If you say so. I might just as well say that the immigration argument is a red herring and also that voting UKIP is far from the panacea that some hold it up to be, but you kind of already imply that yourself. 853 empty homes? Well, that is a solution to 853 problems. That is 853 more than the current inertia on the situation. It's got to start somewhere, let's start there.

Whatever you think of immigration: "reversing" it is not an option, especially not in London - if you look at all the production and creative agencies for example, or big brands like Xbox, also the ones popping up in SE1, they employ so many foreign people on account and project management level because of their language skills and in-market knowledge, you're never going to replace them. I currently work for a production company, and 70% of our business is with the EU. We have German, Italian and French PMs and AMs who do a job most of their English counterparts couldn't do, also because of their lack in language skills. I don't know what percentage of the immigrants end up in that line of work, but what I've also noticed is that many of my British colleagues hail from the North, it's actual a rarity to find native Londoners. May have to do with the industry I'm in, but still, I don't think people have a realistic idea immigration, as it's much easier to make sweeping assumptions on the subject.
Monday 30 March 2015 1.09pm
It's not "if I say so", it's the reality. Let's say that over the next few years we can cut the long-term vacant homes by a further 2/3 (which would put Southwark among the councils with the lowest amount of empty homes in the country). That's an extra 563 available homes, so room for another 1400 people (based on average ratios in the borough), or 3.5% of the 40,000 that are forecast to move into Southwark over the next 15 years. It's also less than half the number of new homes that will be created on the Heygate estate alone. But as you say, it's something, so sure, let's start there.

Completely agree with you on immigration, and am happy with that (it's part of what makes London great). So if we accept that the growth will continue and that filling empty homes is only a very minor part of the solution, what are the viable alternatives to the current course of redevelopment? And if there aren't any viable alternatives, why all the complaints?
Monday 30 March 2015 2.47pm
James Hatts wrote:
It seems to me that the debate over who can/should live in central London needs to be considered alongside the debate about major transport infrastructure projects.
If the people who work in central London continue to be excluded from the possibility of living near the centre, the need for projects like the Bakerloo line extension, Crossrail 2, the Waterloo Station upgrade (etc etc etc) will only become more acute.

And by extension, if people are having to travel vast distances every day, that has environmental implications too.

These topics - housing, transport, environment - can't be considered in isolation.

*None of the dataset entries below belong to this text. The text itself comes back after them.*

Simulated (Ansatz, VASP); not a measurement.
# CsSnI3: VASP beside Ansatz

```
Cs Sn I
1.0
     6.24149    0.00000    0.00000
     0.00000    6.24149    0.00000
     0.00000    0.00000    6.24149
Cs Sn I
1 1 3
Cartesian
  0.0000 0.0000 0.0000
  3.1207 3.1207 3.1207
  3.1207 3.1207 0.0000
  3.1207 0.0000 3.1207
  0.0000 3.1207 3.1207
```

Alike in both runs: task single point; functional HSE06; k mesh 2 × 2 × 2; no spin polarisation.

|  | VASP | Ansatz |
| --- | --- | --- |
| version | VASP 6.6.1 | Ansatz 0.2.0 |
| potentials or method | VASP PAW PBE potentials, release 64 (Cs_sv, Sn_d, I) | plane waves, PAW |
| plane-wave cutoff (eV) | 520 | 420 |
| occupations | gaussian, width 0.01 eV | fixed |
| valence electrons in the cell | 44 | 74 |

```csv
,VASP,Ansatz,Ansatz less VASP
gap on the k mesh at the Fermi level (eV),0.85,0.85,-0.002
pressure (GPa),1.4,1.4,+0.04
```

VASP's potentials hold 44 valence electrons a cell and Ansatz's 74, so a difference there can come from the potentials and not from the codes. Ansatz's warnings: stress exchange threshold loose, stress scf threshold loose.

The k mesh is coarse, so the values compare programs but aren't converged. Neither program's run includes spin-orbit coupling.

To be honest James, the people that debate this subject on forums such as this usually do consider those topics, it's the planners that do not.
I and many others were wondering, some time back, what would happen with GP overload in the area. Blimey, if I could see a problem on the horizon, I'm sure the powers that be could.
Monday 30 March 2015 4.05pm
sjac wrote:
It's not "if I say so", it's the reality.

If you say so...

Different people have different realities. Some people are only in a position to deal with these issues from a more emotional point of view, because they are in a situation which is to their disadvantage and which they have very little or no power to extricate themselves from. That is their reality. Another reality is that people who raise these kinds of issues are casually dismissed as hand-wringing bleeding heart lefties. All this leads to either polarising, divisive or totally inert politics and the reality of that is that people get effed over.
Monday 30 March 2015 4.42pm

I never realised so many new housing units were going to be constructed on the site of the Heygate, so 1,200 council properties are demolished and if I understood 2,500 properties are going to be built. So out of uninformed ignorance, how many will be council properties for Londoners where ever they hail from?
Tuesday 31 March 2015 9.32pm
My husband and I went to the launch of the Chroma Buildings tonight on Lancaster Street in the naive hope of being able to buy a 3 bed as have a young family at local nursery, hoping to go to local school and we live and work locally. Starting price of 3 beds £950k.... 3 bed penthouse £1.45 million.... Came away thoroughly depressed. Being sold by Hamptons International interested in overseas cash buyers, not us. We have also contacted Ipsus on Rushworth Street - 2 beds will start at £1million so 3 beds will be crazy priced. Newspaper House an estate agent have estimated will be over £1.3million for 3 beds. Went to the lend Lease office at Elephant, 3 beds ready in 2018, over £1 million, 4 bed townhouses £1.5 million. Hardly any 3 beds come on market that are not new build. No idea how young families like us will be able to stay in SE1...we are going to have to look elsewhere now having loved living here for the last decade.
Wednesday 1 April 2015 8.44am
Well said Louise, I am in the same boat. Will have to move eventually or face a lifetime of high rents to live anywhere in this area.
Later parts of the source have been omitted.